Pi Day, Pi Minute, or Pi Second?

Javascript (ES6), 114 112 - 15 = 97 bytes

x=>['Pi Day','Pi Minute','Pi Second'].find((x,i)=>[/ar 14/,/(03|15):14:/,/03:14/][i].test(Date()))||'No Pi Time'

Ungolfed:

x=>
['Pi Day', 'Pi Minute', 'Pi Second']  // array of outputs
.find(                                // find first element in the array
    (x, i)=>                          // which returns truthy for this function
    [/ar 14/, /(03|15):14:/, /03:14/] // array of regex patterns
    [i]                               // get corresponding regex based on index
    .test(Date())                     // test it against current date, date is automatically cast to string
) || 'No Pi Time'                     // if no result, then return "No Pi Time"
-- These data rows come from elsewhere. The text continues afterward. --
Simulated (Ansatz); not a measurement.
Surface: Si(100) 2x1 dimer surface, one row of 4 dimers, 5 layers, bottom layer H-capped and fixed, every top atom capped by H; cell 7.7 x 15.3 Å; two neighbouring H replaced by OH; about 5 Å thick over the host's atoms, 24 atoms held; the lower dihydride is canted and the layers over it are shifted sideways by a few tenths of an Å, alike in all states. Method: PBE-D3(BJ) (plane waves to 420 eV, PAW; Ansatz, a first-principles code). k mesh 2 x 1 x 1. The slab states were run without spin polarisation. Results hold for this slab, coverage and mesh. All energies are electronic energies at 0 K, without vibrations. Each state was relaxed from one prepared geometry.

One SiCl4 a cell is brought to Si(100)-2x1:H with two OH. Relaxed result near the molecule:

Thanks for -2 bytes @edc65

Ruby, 125 124 chars

i=[*[(t=Time.new).month,t.day,t.hour,t.min,t.sec].each_cons(2)].index [3,14];i&&$><<['Pi Day','','Pi Minute','Pi Second'][i]

Alas, the cleverer %i[month day hour min sec].map{|x|Time.new.send x} is longer.

The key here is the use of each_cons to avoid repetition (see the last few lines of the explanation below).

i=                          # send i (index) to...
[*                          # convert to array (splat)...
 [
  (t=Time.new).month,       # the current month...
  t.day,t.hour,t.min,t.sec  # etc... (duh)
 ]
 .each_cons(2)              # each consecutive two elements
]                           # [[month, day], [day, hour], [hour, min], etc]
.index [3,14];              # first occurrence of [3, 14]
i&&                         # shorthand for "if i"...
$><<                        # output...
[
 'Pi Day',                  # [month=3, day=14] is Pi Day
 '',                        # [day=3, hour=14] isn't anything
 'Pi Minute',               # [hour=3, min=14] is Pi Minute
 'Pi Second'                # [min=3, sec=14] is Pi Second
][i]                        # index by index (obviously)

Python 2, 219 186 183 Bytes (198-15)

_{I tried}

Ungolfed:

from datetime import datetime

now = datetime.now()
output = ['Pi Day', 'Pi Minute', 'Pi Second', 'No Pi Time']

if now.month == 3 and now.day == 14:
    print output[0]
elif now.hour == 2 and now.minute == 13:
    print output[1]
elif now.minute = 2 and now.second == 13:
    print output[2]
else:
    print output[3]

Golfed:

from datetime import *
n=datetime.now()
a=n.minute
if n.month==3and n.day==14:print'Pi Day'
elif n.hour==2and a==13:print'Pi Minute'
elif a==2and n.second==13:print'Pi Second'
else:print'No Pi Time'